Implementation Notes

Notes from the core design team of Frode Hegland, Stephan Kreutzer, Adam Wern, Peter Wasilko, Christopher Gutteridge, David Millard, Mark Anderson and Günter Khyo.

Please feel free to join the discussion on Our dialog continues there as well as on the open weekly calls we call Open Office Hours.

Guiding Principle

The guiding principle is to preserve as much useful metadata in a human-readable form in an appendix at the back of a document in order for reader software to parse it to allow for advanced interactions, including citing with just copy and paste. The includes citation information as well as preserving structural data such as what text is a heading and so forth. If a competent programmer can read this and figure it out, we’ve succeeded. If not, there is a problem so please feel free to get in touch should you have any problems so we can make an effort for the next implementation information to be better. Therefore please feel free to email and we can discuss it via email or Zoom (or equivalent).

Interactions to Support

Initial Visual-Meta Use Cases.

An overview of the interactions Visual-Meta should support.

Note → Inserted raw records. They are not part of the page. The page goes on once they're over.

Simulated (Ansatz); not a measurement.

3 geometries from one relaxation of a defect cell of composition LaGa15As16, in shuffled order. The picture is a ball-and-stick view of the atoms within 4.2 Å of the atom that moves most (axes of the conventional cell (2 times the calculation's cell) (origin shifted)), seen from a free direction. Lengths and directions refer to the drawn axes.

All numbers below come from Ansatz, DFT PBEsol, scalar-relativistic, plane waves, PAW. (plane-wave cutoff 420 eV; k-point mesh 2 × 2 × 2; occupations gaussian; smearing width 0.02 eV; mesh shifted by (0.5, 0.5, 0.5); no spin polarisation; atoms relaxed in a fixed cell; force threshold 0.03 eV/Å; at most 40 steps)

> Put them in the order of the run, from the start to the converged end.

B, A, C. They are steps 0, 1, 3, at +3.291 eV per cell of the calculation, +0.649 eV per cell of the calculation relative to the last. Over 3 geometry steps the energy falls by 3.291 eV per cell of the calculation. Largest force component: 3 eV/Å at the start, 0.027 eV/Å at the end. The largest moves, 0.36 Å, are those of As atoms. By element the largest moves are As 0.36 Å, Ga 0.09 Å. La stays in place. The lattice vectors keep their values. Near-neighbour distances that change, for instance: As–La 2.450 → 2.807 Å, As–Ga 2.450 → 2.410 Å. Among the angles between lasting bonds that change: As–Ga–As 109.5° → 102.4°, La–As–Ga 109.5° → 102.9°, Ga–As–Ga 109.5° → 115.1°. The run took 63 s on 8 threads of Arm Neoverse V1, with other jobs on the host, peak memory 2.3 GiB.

It is important to note that Visual-Meta is only an approach and as such, not all implementation of authoring and reading software will support all BibTeX content. The minimum is author, title and date. This allows for flexible choice of what BibTeX is relevant for producers of documents.

The Be-All and End-All of Visual-Meta @{visual-meta-start} & @{visual-meta-end}

‘ @{visual-meta-start}’ and ‘ @{visual-meta-end}’is not valid BibTeX, they are the external wrappers for Visual-Meta. Implementations are of course open but parse documents from the end so that the end page is what marks the inclusion of Visual-Meta. They could have looked like anything but Visual-Meta started as simply a BibTeX embed so this is early legacy.

Extending Visual-Meta : Wrapper around Sections

Extending Visual-Meta is in principle as simple as stating with the the ‘@{visual-meta-start}’ and ‘ @{visual-meta-end}’ markers, though preferably after the BibTeX basic information, what the wrappers contain, using the this format ‘@{Dublin-core}’, ‘@{augmented-text-author-mind-map}’ where the syntax is to specify the contents but also its origin (as in the case of the Author Mind Map) unless generally known (such as Dublin Core).

Extensions Outside

Visual-Meta can potentially also support metadata to bind the document(s).

Method of Writing

Visual-Meta is never indented and line breaks matter for parsing.

An outline of the sections of Visual-Meta is described below. You can also see Visual-Meta Example with Headings or Visual-Meta Plain.

Well Formed Visual-Meta

A well formed Visual-Meta Appendix includes the Minimum Requirements and any optional elements.

Minimum Requirements

Visual-Meta must have the Intro and Descriptive including author, title and year, where further BibTeX fields can be added but not all Readers will parse them. You are strongly encouraged to include the full Description to make the Visual-Meta useable by anyone who wants to parse the data, today on in a thousand years.

Optional Elements

Everything else is optional, including Structural information. Optional element sections must be enclosed with a start of a line of ‘@name of section{‘ followed by a line of ‘}’, as shown below, where the line breaks are important for parsing:

@name of section{
specific contents

For example, to add metadata in Dublin Core format you need to specify ‘@dublin-core{‘ at the start of that section.

External References

You may also choose to reference external resources, though this has not been specified yet.

Connecting Documents

Reader software can use the Visual-Meta to ‘know’ what documents are in the user’s system (hard drive/cloud etc.) and therefore provide affordances for clicking on a cited document which they have and opening the document, straight to the cited page, without having to go through a web portal.

Experimental Variables

Experimental: If the value you are adding is not fully accurate, place a ? after that field. 
For example: year = {2020},?

If you are not sure about the spelling, you can append ‘sp?’. 
For example author = {Frode Alexander Hegland},sp?